I was in grade school in Miami forty five years ago during the Cuban Missile Crisis. I remember vividly the "Atom Bomb Drills" in which the bell rang three times, air raid sirens went off, the teacher pulled the blinds and we got under our desks with our hands over our eyes and our heads between our legs so we wouldn’t be blinded by the flash. Blindness was the big fear that was impressed upon us by our teachers and our parents. We were scared but we were reassured that if we did these things, we would be Okay. I remember also that there were more and more absences from our classroom as students were taken out of school by their parents to prepare to flee for Jacksonville. My family stayed because my Dad said, "No damn commie is going to make me leave my home!" They had special prayer services at church. People stocked up on milk and toilet paper.

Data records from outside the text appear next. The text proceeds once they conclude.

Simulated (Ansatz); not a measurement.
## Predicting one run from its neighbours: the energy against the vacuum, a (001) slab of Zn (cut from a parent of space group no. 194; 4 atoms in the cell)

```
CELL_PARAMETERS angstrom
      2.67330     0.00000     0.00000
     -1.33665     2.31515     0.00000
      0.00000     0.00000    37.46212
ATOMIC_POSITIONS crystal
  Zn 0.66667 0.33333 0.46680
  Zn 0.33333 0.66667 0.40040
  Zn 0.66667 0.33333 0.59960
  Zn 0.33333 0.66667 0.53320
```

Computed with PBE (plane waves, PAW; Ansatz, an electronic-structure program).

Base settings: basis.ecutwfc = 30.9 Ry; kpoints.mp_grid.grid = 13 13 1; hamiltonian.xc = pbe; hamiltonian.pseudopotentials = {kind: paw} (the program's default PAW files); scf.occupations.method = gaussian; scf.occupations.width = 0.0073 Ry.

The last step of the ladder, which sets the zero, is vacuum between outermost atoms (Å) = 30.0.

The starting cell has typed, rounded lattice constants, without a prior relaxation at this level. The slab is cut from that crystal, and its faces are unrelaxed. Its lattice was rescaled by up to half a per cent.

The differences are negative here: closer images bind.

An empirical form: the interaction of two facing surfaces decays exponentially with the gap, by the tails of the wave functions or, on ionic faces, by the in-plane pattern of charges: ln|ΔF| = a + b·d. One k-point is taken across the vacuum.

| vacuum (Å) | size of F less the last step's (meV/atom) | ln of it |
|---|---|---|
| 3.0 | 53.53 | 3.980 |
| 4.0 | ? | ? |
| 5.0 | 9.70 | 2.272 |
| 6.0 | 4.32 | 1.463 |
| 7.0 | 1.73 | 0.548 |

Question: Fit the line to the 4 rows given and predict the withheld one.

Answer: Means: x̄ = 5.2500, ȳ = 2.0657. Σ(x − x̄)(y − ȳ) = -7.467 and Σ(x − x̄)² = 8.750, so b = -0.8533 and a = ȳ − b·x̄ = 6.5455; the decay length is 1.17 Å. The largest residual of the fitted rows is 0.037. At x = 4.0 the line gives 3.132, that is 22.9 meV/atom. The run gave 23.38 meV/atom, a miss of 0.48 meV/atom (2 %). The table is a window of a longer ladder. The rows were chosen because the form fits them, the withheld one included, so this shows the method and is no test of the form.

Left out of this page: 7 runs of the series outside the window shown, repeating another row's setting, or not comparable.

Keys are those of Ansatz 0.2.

Of course, as I learned later, those drills and the preparations were useless because we would all have been obliterated in a second had the missile crisis come down to an actual exchange. It wouldn’t have mattered who started it, or which political system was better, or who was at fault; the world would have died in October, 1962. Those who supported a nuclear strike and those who opposed it would all be dead—long these forty five years.
So words cannot express or even begin to describe my shock, outrage, and outright terror as a result of Senator Clinton’s comments about a swift, nuclear response to a "what if" scenario of Iran attacking Israel. I cannot believe people are even discussing such an event. There will be no survivors in a nuclear exchange. During the Cold War, the deterrent effect was called MAD—Mutual Assured Destruction. The idea was that no one would start a nuclear exchange because both sides would be destroyed and the damage would be global. It is not just a question of surviving the initial blast but of surviving the aftermath as well.
People who want to debate the issue of whether to nuke Iran (or any other country)in a hypothetical essay question scenario ought to first watch two movies: the 1959 version of "On The Beach" and an even more frightening movie "Testament" from 1983. Neither of these movies is hopeful. Neither has a happy ending. Nuclear war does not have a happy ending. Nuclear war should not be romanticized. That stupid and dangerous series "Jericho" does not reflect the reality that isolation in Kansas or anywhere else would not protect the survivors from the result of nuclear fallout and nuclear winter: a long, painful death from radiation sickness and starvation in a never ending, freezing, polluted night.
Nuclear war is not something to joke about (bomb, bomb, bomb Iran--hello John, are you listening?). Nuclear war should never be politicized in a "what if" scenario. One does not pander to a real or imagined interest group for votes by hawking a nuclear response to a hypothetical question--there will be no more elections after a nuclear exchange. One does not show one’s patriotism by promoting a nuclear response to a hypothetical question--there will be no countries left.
Once one side in a conflict politicizes this issue, the other side feels compelled to politicize this issue. I am not talking about candidates here. I am talking about countries. The result is escalation rather than resolution of conflict. If you think the war in Iraq is recruiting tool for Al Qaeda, consider how much more recruitment propaganda Senator Clinton’s comments will provide.
Her comments reflect an incalculable misunderstanding of the effect that a nuclear exchange would have on our country and the world. The fact that Senator Clinton would bring up such a scenario while trying to garner votes in a political context shows that she is desperate, unthinking, and unqualified to be President of a book club, much less the United States. Women who care about their children's futures do not propose nuclear war as a response to any question about security or foreign policy.
To all voters in Pennsylvania who read this diary: Don’t listen to the predictions—just remember that every vote counts and if Barack wins your town or precinct by one vote (as he did in my town Catlett) or by one thousand votes, we will be making the world just a little bit safer. The change we seek is not just political or social. It is also nuclear.